Cholesky Decomposition and Linear Programming on a GPU

June 6th, 2006

Rapid evolution of GPUs in performance, architecture, and programmability provides general and scientific computational potential beyond their primary purpose, graphics processing. This work presents an efficient algorithm for solving symmetric and positive definite linear systems using the GPU. Using the decomposition algorithm and other basic building blocks for linear algebra on the GPU, the paper demonstrates a GPU-powered linear program solver based on a Primal-Dual Interior-Point Method. (Cholesky Decomposition and Linear Programming on a GPU, Jin Hyuk Jung, Scholarly Paper Directed by Dianne P. O’Leary, Department of Computer Science, University of Maryland, 2006.)

GPUFFTW: High Performance GPU-based FFT Library

May 30th, 2006

This paper by Govindaraju et al. describes a high-performance FFT algorithm on GPUs. The algorithm is highly tuned for GPUs using memory optimizations. It further improves performance using pipelining strategies. In practice, it is able to achieve 4x higher computational performance on a $500 NVIDIA GPU than optimized single precision FFT algorithms on high-end CPUs costing $1500. (“Efficient memory model for scientific algorithms on graphics processors”, Naga Govindaraju, Scott Larsen, Jim Gray and Dinesh Manocha, UNC Tech. Report 2006)

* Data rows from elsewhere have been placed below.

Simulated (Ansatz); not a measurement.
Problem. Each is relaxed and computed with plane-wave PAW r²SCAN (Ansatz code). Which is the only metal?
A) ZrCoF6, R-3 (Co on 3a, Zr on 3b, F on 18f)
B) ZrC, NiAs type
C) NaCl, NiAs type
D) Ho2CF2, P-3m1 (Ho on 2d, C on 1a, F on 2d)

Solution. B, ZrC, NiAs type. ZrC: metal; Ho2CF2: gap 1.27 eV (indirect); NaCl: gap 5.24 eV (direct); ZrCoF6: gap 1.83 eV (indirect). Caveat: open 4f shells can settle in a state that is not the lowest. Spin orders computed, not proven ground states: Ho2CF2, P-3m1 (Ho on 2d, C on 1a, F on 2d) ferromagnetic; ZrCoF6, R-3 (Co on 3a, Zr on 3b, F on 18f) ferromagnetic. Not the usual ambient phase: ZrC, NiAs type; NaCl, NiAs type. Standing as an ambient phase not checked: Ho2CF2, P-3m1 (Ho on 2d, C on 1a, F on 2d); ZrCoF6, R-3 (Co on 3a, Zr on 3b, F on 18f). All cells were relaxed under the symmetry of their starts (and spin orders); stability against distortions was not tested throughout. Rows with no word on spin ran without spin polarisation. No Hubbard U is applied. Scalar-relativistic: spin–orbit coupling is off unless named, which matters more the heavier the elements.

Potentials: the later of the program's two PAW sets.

Universal employment of modern graphics hardware by the example of the optimization of a speech recognition system

May 24th, 2006

In this masters thesis by Christian Fenzl (accomplished at the University of Applied Sciences in Darmstadt), an easy to use framework is implemented with additional demos to show the main concepts of gpgpu. Furthermore, a demo implementation is included which calculates scores on feature vectors used in a speech recognition system (about 12 times faster than an equivalent cpu implementation). An application with several demos using the framework including the fully documented source code (English) and the paper itself (German) is available. The framework code is recommended especially for gpgpu beginners to look into the OpenGL and DirectX code which shows how gpgpu programs can be developed.

Floating-Point Computation with Just Enough Accuracy

May 24th, 2006

This paper by Dietz et al. from ICCS 2006 details and microbenchmarks the use of pairs of native precision values to obtain higher accuracy results using DSP, SWAR, and GPU hardware. It also dicusses a way to speculatively use lower precision, recomputing with higher precision only when accuracy constraints are not met.(Floating-Point Computation with Just Enough Accuracy)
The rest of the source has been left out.